Docker Overview

Why It Exists

Before containers, deploying software was a nightmare of environment inconsistency. A developer would write code on their laptop running macOS with Node.js 18, Python 3.11, and specific versions of OpenSSL. The staging server ran Ubuntu 20.04 with Node.js 16. The production server ran Amazon Linux 2 with a different OpenSSL. The result: "it works on my machine" became the most feared phrase in software engineering.

The solutions before Docker were insufficient:

Virtual machines — Full OS per application. 5-30 second boot times. 500MB-10GB per VM. Memory overhead for each guest OS kernel.
Configuration management (Ansible/Chef/Puppet) — Manages the host, not the application. Drift over time. "Snowflake" servers.
Language-specific packaging (pip, npm, gem) — Only manages that language's dependencies. System libraries, OS packages, and configuration are left to chance.

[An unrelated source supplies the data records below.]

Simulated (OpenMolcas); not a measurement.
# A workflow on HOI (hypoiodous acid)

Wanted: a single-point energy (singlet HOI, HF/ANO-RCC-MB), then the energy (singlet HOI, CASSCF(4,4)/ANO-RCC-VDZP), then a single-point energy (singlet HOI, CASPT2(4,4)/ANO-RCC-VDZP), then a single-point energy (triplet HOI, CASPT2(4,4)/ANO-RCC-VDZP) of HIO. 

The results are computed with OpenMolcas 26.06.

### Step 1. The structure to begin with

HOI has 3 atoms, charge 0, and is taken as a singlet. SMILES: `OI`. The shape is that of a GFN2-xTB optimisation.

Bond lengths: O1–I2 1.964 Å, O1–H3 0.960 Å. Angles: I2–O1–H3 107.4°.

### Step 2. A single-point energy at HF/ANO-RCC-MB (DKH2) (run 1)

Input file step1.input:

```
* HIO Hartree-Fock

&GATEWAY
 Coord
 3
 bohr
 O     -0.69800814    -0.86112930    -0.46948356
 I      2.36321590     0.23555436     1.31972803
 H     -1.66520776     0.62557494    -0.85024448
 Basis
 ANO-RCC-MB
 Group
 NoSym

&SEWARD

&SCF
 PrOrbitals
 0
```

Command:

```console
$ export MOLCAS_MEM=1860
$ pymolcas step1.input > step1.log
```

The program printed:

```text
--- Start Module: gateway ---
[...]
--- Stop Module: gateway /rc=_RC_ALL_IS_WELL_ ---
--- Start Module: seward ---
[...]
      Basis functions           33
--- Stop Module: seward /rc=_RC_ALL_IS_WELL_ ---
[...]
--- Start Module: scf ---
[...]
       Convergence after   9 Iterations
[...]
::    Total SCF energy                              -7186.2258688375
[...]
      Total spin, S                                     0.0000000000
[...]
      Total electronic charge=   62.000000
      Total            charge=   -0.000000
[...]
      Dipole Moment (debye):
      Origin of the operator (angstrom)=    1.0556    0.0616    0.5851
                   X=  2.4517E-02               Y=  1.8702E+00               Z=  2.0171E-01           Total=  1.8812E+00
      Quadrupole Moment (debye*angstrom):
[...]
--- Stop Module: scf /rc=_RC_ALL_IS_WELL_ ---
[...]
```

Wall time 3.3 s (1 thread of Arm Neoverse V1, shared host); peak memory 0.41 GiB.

Docker, released in 2013, solved this by packaging an application with all of its dependencies — libraries, system tools, runtime, and configuration — into a single, portable artifact called a container image. The key insight was leveraging existing Linux kernel features (namespaces, cgroups, union filesystems) rather than hardware virtualization.

The Impact

Metric	Before Docker	After Docker
Environment consistency	Low (manual setup)	Perfect (image is identical)
Deployment time	Minutes to hours	Seconds
Resource overhead	500MB+ per VM	5-50MB per container
Boot time	30-60 seconds (VM)	<1 second
Density per host	5-10 VMs	50-100+ containers
Developer onboarding	Days (setup env)	Minutes (docker compose up)

First Principles

Containers vs. Virtual Machines

The fundamental difference: VMs virtualize hardware, containers virtualize the operating system. Containers share the host kernel, eliminating the overhead of running multiple OS instances.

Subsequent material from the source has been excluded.